Indonesia/Malaysia Home to Thriving Tyre Retail Markets

Created: November 02, 2010

    As the Asian region’s car parc continues to swell in the wake of economic recovery, the demand for aftermarket products and services is also said to be increasing. GfK Asia, which conducts retail audits in the automotive aftermarket in major Asian cities like Bangkok, Kuala Lumpur, Jakarta, Manila and Seoul, recently looked into the relationship between car “populations” in these cities relative to the number tyre servicing garages and compared the saturation levels in differing economies. While each tyre servicing garage in developing cities such as Kuala Lumpur, Bangkok, Jakarta and Manila serviced an average of 2250 vehicles, this figure is almost halved, at 1172:1 in a “developed” city such as Seoul. The Malaysian figure is almost four times the 674:1 average ratio GfK published in April 2009.
    “Our study shows that there has been a considerable increase in the number of automotive related retailers in the region. Take Jakarta for example. GfK’s most recent universe count conducted in May 2010 registered a 23 per cent increase in the total number of car garages and tyre specialists as compared to the previous one carried out in April 2009,” commented Stanley Kee, regional commercial director of GfK Asia.

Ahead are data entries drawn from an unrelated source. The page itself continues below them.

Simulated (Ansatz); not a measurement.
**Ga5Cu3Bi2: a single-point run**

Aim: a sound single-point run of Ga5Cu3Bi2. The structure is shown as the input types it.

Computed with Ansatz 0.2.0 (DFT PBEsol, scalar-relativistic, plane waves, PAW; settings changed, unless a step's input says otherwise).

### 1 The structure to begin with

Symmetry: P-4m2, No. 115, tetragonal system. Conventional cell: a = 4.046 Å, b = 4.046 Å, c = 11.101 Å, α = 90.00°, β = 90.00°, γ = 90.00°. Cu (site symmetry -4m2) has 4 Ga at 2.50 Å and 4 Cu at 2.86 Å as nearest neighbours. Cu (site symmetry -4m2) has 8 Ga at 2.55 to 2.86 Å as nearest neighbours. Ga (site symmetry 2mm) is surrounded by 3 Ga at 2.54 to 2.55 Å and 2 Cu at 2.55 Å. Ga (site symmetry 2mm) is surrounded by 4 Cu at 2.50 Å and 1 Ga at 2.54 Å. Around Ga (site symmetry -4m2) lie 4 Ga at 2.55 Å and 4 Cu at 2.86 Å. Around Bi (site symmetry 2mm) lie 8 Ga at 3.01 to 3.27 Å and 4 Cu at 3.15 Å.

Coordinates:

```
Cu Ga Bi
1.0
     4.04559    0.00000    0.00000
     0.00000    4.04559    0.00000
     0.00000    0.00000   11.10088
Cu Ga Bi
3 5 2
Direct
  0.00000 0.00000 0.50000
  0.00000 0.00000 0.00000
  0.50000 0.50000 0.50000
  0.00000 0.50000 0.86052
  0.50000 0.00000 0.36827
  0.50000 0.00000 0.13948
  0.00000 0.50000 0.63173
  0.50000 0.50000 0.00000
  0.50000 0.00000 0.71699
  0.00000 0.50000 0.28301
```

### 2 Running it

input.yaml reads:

    “The automotive industry is one of the region’s key economic drivers because many economic activities rely on or are linked to this industry,” added Kee. “Vice versa, improving consumer sentiments have also boosted the performance of the industry when the global economy started picking up.”
    GfK findings also reported revenue increases in the passenger car tyre aftermarket across Indonesia, Malaysia, and Korea when comparing the respective countries’ latest quarter’s sales values with the same quarter in 2009. Developing economies like Malaysia and Indonesia grew at a higher rate of 8.3 and 17.9 per cent respectively, while the replacement car tire industry in South Korea, a developed market, grew at a much lesser extent at 2.5 per cent.
    “As cars become more stylish, tyre trends move in similar tandem to match in sophistication, leaning towards higher speed ratings, and heavier tires as a result of larger rims as well as wider tyre widths. In addition to the increased weight, rising costs of raw materials have been causing prices of tyres to rise over the past year,” noted Mr. Kee.
    In the last 12 months, total value of the replacement car tyre industry in Jakarta alone reportedly totalled US$79 million with the price per tyre averaging $ 72, while in Malaysia’s Klang Valley, the market value came up to more than $224 million, with each tire costing $67 on average.
    Looking forward, Mr. Kee concluded, “With vehicle population in developing countries on a constant uptrend, there is definitely more room for retail network expansion and also for the entrance of more players to meet the high demand of the constantly evolving automotive industry. The industry would be better able to provide truly localized, quicker and dedicated professional service to vehicle owners.